Least-Squares (Model Fitting) Algorithms

Least Squares Definition
Trust-Region-Reflective Least Squares
Interior-Point Linear Least Squares
Levenberg-Marquardt Method
lsqlin Active-Set Algorithm

Least Squares Definition

Least squares, in general, is the problem of finding a vector x that is a local minimizer to a function that is a sum of squares, possibly subject to some constraints:

$\min_{x} {‖ F (x) ‖}_{2}^{2} = \min_{x} \sum_{i} F_{i}^{2} (x)$

such that A·x ≤ b, Aeq·x = beq, lb ≤ x ≤ ub.

There are several Optimization Toolbox™ solvers available for various types of F(x) and various types of constraints:

Solver	F(x)	Constraints
`mldivide`	C·x – d	None
`lsqnonneg`	C·x – d	x ≥ 0
`lsqlin`	C·x – d	Bound, linear
`lsqnonlin`	General F(x)	Bound
`lsqcurvefit`	F(x, xdata) – ydata	Bound

There are five least-squares algorithms in Optimization Toolbox solvers, in addition to the algorithms used in mldivide:

Trust-region-reflective
Levenberg-Marquardt
lsqlin active-set
lsqlin interior-point
The algorithm used by lsqnonneg

All the algorithms except the lsqlin active-set algorithm are large-scale; see Large-Scale vs. Medium-Scale Algorithms. For a general survey of nonlinear least-squares methods, see Dennis [8]. Specific details on the Levenberg-Marquardt method can be found in Moré [28].

Trust-Region-Reflective Least Squares

Trust-Region-Reflective Least Squares Algorithm

Many of the methods used in Optimization Toolbox solvers are based on trust regions, a simple yet powerful concept in optimization.
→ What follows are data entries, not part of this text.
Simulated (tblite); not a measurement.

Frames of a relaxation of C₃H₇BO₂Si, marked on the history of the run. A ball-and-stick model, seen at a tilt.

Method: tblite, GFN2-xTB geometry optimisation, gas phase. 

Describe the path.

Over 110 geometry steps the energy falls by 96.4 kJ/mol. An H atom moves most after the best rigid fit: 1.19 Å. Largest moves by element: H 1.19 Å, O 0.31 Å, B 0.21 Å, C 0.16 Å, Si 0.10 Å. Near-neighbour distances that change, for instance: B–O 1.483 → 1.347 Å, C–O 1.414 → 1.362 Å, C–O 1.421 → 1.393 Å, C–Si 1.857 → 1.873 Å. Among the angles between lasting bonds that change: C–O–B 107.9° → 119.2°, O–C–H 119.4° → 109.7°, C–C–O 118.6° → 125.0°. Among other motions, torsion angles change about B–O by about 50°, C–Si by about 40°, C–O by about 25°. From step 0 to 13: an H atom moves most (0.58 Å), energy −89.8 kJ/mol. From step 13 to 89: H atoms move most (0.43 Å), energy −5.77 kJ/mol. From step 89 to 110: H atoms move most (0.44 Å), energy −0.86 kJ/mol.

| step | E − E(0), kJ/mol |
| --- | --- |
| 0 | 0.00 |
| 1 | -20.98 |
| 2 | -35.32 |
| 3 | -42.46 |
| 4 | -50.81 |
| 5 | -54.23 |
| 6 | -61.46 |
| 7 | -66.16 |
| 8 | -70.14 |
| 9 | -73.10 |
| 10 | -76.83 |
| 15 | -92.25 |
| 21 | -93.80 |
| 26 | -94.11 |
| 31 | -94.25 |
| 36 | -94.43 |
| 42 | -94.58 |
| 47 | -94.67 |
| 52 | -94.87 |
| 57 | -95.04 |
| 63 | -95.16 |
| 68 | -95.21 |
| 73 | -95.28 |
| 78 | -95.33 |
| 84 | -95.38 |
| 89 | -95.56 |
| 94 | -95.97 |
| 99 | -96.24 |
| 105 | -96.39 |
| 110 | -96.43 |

To understand the trust-region approach to optimization, consider the unconstrained minimization problem, minimize f(x), where the function takes vector arguments and returns scalars. Suppose you are at a point x in n-space and you want to improve, i.e., move to a point with a lower function value. The basic idea is to approximate f with a simpler function q, which reasonably reflects the behavior of function f in a neighborhood N around the point x. This neighborhood is the trust region. A trial step s is computed by minimizing (or approximately minimizing) over N. This is the trust-region subproblem,

\min_{s} {q (s), s \in N} .

(11-1)

The current point is updated to be x + s if f(x + s) < f(x); otherwise, the current point remains unchanged and N, the region of trust, is shrunk and the trial step computation is repeated.

The key questions in defining a specific trust-region approach to minimizing f(x) are how to choose and compute the approximation q (defined at the current point x), how to choose and modify the trust region N, and how accurately to solve the trust-region subproblem. This section focuses on the unconstrained problem. Later sections discuss additional complications due to the presence of constraints on the variables.

In the standard trust-region method ([48]), the quadratic approximation q is defined by the first two terms of the Taylor approximation to F at x; the neighborhood N is usually spherical or ellipsoidal in shape. Mathematically the trust-region subproblem is typically stated

\min {\frac{1}{2} s^{T} H s + s^{T} g such that ‖ D s ‖ \leq Δ},

(11-2)

where g is the gradient of f at the current point x, H is the Hessian matrix (the symmetric matrix of second derivatives), D is a diagonal scaling matrix, Δ is a positive scalar, and ∥ . ∥ is the 2-norm. Good algorithms exist for solving Equation 11-2 (see [48]); such algorithms typically involve the computation of a full eigensystem and a Newton process applied to the secular equation

$\frac{1}{Δ} - \frac{1}{‖ s ‖} = 0.$

Such algorithms provide an accurate solution to Equation 11-2. However, they require time proportional to several factorizations of H. Therefore, for trust-region problems a different approach is needed. Several approximation and heuristic strategies, based on Equation 11-2, have been proposed in the literature ([42] and [50]). The approximation approach followed in Optimization Toolbox solvers is to restrict the trust-region subproblem to a two-dimensional subspace S ([39] and [42]). Once the subspace S has been computed, the work to solve Equation 11-2 is trivial even if full eigenvalue/eigenvector information is needed (since in the subspace, the problem is only two-dimensional). The dominant work has now shifted to the determination of the subspace.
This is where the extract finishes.